June 13 2006
(These are only getting posted now – I only had time to take notes while on the road…)
A few mornings ago I was standing by a river at 5 AM doing a bird survey and couldn’t imagine in a few days I’d be in a different part of the world working in another life as a Sound Engineer.
Now here in Vienna, sleep-deprived, late at night in the middle of rehearsing for the Gospel at Colonus, I can’t imagine being by the side of a river in California doing bird surveys.
I had a lucky 7 hours of sleep my first night in Vienna (after being awake for about 24 hours) and it’s been downhill ever since. I’ve been trying to cram into my head the mysteries of this digital sound board, (I have never seen one, let alone touched one), the signal paths and layers of submasters, VCAs, matrices, so I know how to use it. My sound designer Ron and the 3 wonderful wonderful Vienna sound guys are putting the system together and fine-tuning it while I am running the board for rehearsals and trying to remember all the changes that are happening on stage. All my sound equipment would fill the back of a pickup truck to the height of the cab. I don’t understand much of it – it’s like rocket science to me – there’s acres of cables, racks of distribution centers, wireless microphone systems – and all the technical technicalities that go with each, and putting each system together so they are compatible. How do people learn this stuff??
It’s the usual tech madness – never enough time to get the set built, get the sound system set up and tested and fine-tuned, get the lights programmed correctly, and rehearse the entire show. In fact, I don’t think we have EVER had a complete runthrough of the show before the first night’s preview. It might be a little easier if we did the same show every venue, but oh no, that would not be the Gospel at Colonus.

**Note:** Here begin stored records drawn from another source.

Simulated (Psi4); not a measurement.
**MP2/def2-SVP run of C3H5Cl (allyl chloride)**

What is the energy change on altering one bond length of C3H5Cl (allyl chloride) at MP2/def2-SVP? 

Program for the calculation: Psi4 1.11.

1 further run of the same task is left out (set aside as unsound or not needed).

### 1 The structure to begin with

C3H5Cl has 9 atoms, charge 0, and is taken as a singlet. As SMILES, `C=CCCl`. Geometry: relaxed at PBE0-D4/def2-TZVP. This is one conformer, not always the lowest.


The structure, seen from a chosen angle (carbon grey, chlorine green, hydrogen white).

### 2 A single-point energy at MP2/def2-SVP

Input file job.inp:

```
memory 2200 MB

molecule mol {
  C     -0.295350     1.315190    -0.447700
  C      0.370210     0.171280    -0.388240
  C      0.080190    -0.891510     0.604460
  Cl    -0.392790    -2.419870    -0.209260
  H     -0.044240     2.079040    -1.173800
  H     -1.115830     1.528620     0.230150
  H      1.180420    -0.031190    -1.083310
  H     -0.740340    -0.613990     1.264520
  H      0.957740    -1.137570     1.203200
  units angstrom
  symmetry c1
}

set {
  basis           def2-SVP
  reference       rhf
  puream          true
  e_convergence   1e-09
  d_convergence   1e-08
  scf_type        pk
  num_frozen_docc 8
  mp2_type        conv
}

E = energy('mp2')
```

Lee the director is always adding a little bit here, changing a little bit there. In this run we have a group of Africans who carry the dead Oedipus (Clarence of the Blind Boys) out of the church (this eats up 2 hours of rehearsal time). And, since we are doing the show for the first time ever in a church, everything has to be re-blocked: where will the actors stand and walk? On the ‘stage’ (where the pulpit is), upstairs (which was built for this show), in the side balconies upstairs or down, in the aisles, in the upstairs balcony? Every lighting cue must be changed – when their positions are decided on. The stage manager must then figure out when to call the light cues.
Then here’s where my fun comes in: here in Vienna, one musician/singer is not able to come, another – at the last minute - is not coming, and Fred is returning to the show for the first time since 1995. Who will be singing what now? While Lee is always adding a few lines here, Bob the composer is always adding a bit of singing there, and who’s singing what always changes.
We don’t even get through the first act the first day, and on the second day, we don’t even get through the second act, and we have our first preview that evening. This is the night I get nervous. I am using notes for the first time ever, although I rarely have time to even glance at them during the show. I just rely on instinct to know which microphone to bring up – I have the Michigan version of the show in my head, and I hope that one time we briefly ran through the new versions of the songs here that I will remember who is singing them this time.
I am just blown away every time we do this show, with how it comes together. The first day you arrive, producing a show out of this pandemonium looks impossible. It looks like the stage will never be finished being built; during the very short rehearsal times, the sound sounds iffy, the lights are way behind on re-writing cues, and the actors are stumbling over their lines, and the singers aren’t singing at full volume so you really have NO idea what they’ll sound like in a show. You just can’t imagine that all these pieces of the puzzle will actually grow and join together to make a beautiful picture. I’ve always felt that way about theatre – it’s magic watching this process, and more so for the Gospel because I so love this show and the people.
Tuesday night, right before our first show starts, Kevin, one of the actors, comes on stage and announces that this is a ‘rehearsal,’ and that we will stop it to go over something again if we need to, as we haven’t had a full run-through of the show. I am nervous, as usual during the first preview, either that some of the microphones suddenly won’t work (even though I have checked them a dozen times the half hour before the show), or I’ll forget who is saying what line and forget to bring the mics up. My fingers are shaking at the very beginning, and when I have a big sequence of actors speaking and different singers singing, my fingers shake again, but I got everything right.
In fact, we never had to stop the show at all – we pulled off the whole show without any noticeable hitches, the singers were all on fire, and the Vienna audience seemed to absolutely love it.
Us techies upstairs were so thrilled we pulled it off, we were cheering just as loud as the audience!